My articles will never be.

Nor, most likely, will yours.

Nor anyone else's, save for the guy who was writing articles consisting of a blank page, titled "Empty Article #1" through "Empty Article #99". But that's cheating -- a perfect blank, unlike most other "perfect" goals, is actually attainable.

Or ... we should say it's attainable in writing. For in that case it consists of a simple absence of words.

In fact, in the universe in general, a perfect blank is not attainable. For a perfect blank would be, after all, a perfect vacuum, and aside from the problem of provoking Nature's wrath should you achieve one[1], there is the problem that just about all real-world materials have a nonzero vapor pressure, which means you'll get random molecules floating around in your "perfect vacuum". And so poof, there goes your perfection.

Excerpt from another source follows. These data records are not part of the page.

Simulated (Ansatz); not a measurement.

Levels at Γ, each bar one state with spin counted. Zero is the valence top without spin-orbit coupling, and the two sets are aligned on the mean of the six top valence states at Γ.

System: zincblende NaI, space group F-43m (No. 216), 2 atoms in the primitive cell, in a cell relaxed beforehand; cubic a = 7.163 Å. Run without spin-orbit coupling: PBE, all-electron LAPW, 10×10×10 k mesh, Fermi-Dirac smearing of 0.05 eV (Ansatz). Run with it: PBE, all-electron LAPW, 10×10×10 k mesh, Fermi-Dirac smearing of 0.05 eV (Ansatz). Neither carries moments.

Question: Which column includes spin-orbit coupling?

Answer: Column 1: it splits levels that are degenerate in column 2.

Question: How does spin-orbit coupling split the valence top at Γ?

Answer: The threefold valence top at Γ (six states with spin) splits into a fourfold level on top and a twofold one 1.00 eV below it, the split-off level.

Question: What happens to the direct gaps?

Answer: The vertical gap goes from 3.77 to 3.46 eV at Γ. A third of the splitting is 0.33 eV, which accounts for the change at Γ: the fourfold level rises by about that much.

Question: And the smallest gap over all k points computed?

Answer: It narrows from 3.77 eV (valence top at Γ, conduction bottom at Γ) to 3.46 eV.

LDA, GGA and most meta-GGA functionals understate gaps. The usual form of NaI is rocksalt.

But it gets worse! Have you heard of vacuum fluctuations?

Didn't think so. Well, you're about to.

It seems that Nature doesn't just hate a vacuum, Nature actively forbids a vacuum. You may have heard of the "uncertainty principle". It's something from quantum mechanics, and it says that ... oh forget it, let's not go there tonight, it's late. Let it suffice to say that it implies that you can never really know that a piece of space is empty. And so, if you were to achieve a perfect vacuum, some confused particles would most likely just kind of appear, as if by magic, right in the middle of your "empty" space.

Because nature is like that.


  1. "Nature abhors a vacuum", they say. Right?